Fallow on Broadband
Brian Fallow makes some good points on broadband:
Going further than the current programme of laying fibre to the cabinet, taking fibre to the home is estimated to cost a further $6.2 billion, of which the Government is contemplating stumping up about a quarter.
Brian is quoting the Castalia report, which I covered on Saturday. That estimate is based on using telcos only to do fibre to the home. It has been estimated the cost drops by around $2 billion if you bring utility lines companies into the equation.
But we have something of a tradition of being penny-wise, pound foolish when it comes to infrastructure investment.
We are paying a stiff price for neglecting investment in the national grid.
Auckland would be a better-functioning city right now if it had gone for light rail when Sir Dove-Meyer Robinson advocated it and/or had completed its highway network.
Indeed.
Sceptics of the Government’s plans are on firmer ground perhaps when they question whether they would pay off in lifting the country’s unimpressive productivity levels. Surely fibre to the workplace is what counts there.
However the boundary between home and workplace is becoming fuzzier.
If the aim of this exercise is to deliver infrastructure that will be as important for the coming century as roads and power lines were for the last one, then part of that future-proofing should take account of carbon costs and the gains to be had if telecommunications can be substituted for transport.
When your home Internet connection means you can access the office LAN as quickly as if you were in the office, and when it means you can be video-conferenced to one or more colleagues more quickly that it would take to walk down a corridor, then you will have a significant exodus of people going from work to working from home.
Details about how it will be structured and intersect with existing players are on the non-existent side of scant at this stage but Communications Minister Stephen Joyce is promising more information within a matter of weeks.
“It is a plan to proceed over 10 years, to achieve a step change and do it faster than the market would otherwise do it,” he said.
“The argument is it provides a competitive advantage to New Zealand as a whole to get this infrastructure in ahead of some other countries.”

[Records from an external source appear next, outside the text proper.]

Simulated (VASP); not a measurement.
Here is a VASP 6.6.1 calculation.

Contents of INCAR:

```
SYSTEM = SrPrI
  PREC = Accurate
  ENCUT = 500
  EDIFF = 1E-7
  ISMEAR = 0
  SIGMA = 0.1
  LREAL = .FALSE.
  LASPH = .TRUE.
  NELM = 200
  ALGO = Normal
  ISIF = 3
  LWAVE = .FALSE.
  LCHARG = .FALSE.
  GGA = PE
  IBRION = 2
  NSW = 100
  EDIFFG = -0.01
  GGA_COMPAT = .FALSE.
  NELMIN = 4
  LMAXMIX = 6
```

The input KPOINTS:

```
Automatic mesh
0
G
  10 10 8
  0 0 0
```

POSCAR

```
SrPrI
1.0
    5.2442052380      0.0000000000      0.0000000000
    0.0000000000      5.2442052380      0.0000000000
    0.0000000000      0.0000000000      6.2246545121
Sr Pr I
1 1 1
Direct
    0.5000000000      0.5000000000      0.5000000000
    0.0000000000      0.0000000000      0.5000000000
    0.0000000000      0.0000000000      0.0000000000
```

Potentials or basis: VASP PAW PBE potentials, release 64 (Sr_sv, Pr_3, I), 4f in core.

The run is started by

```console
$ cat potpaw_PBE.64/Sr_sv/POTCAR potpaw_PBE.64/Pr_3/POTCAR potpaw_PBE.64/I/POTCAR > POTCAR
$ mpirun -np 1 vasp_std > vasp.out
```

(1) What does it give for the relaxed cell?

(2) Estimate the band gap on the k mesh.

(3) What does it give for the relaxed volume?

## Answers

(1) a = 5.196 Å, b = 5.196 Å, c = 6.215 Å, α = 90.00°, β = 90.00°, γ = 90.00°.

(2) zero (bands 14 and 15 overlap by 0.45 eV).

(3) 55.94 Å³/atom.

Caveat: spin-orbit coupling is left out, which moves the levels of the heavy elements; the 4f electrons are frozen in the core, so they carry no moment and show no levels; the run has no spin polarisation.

It is not too much of a simplification to say that, historically, the things which have really propelled the New Zealand economy forward have been technologies which overcome or mitigate the tyranny of distance, like refrigerated shipping in the 1880s or jet travel in the 1960s.
It is hard enough to achieve productivity gains through economies of scale or scope given our small size and remoteness.
We are the only OECD country that is both very remote and very small. To stay competitive we do need to be ahead of the pack when it comes to technologies that, as Steve Joyce said, mitigate the tyranny of distance.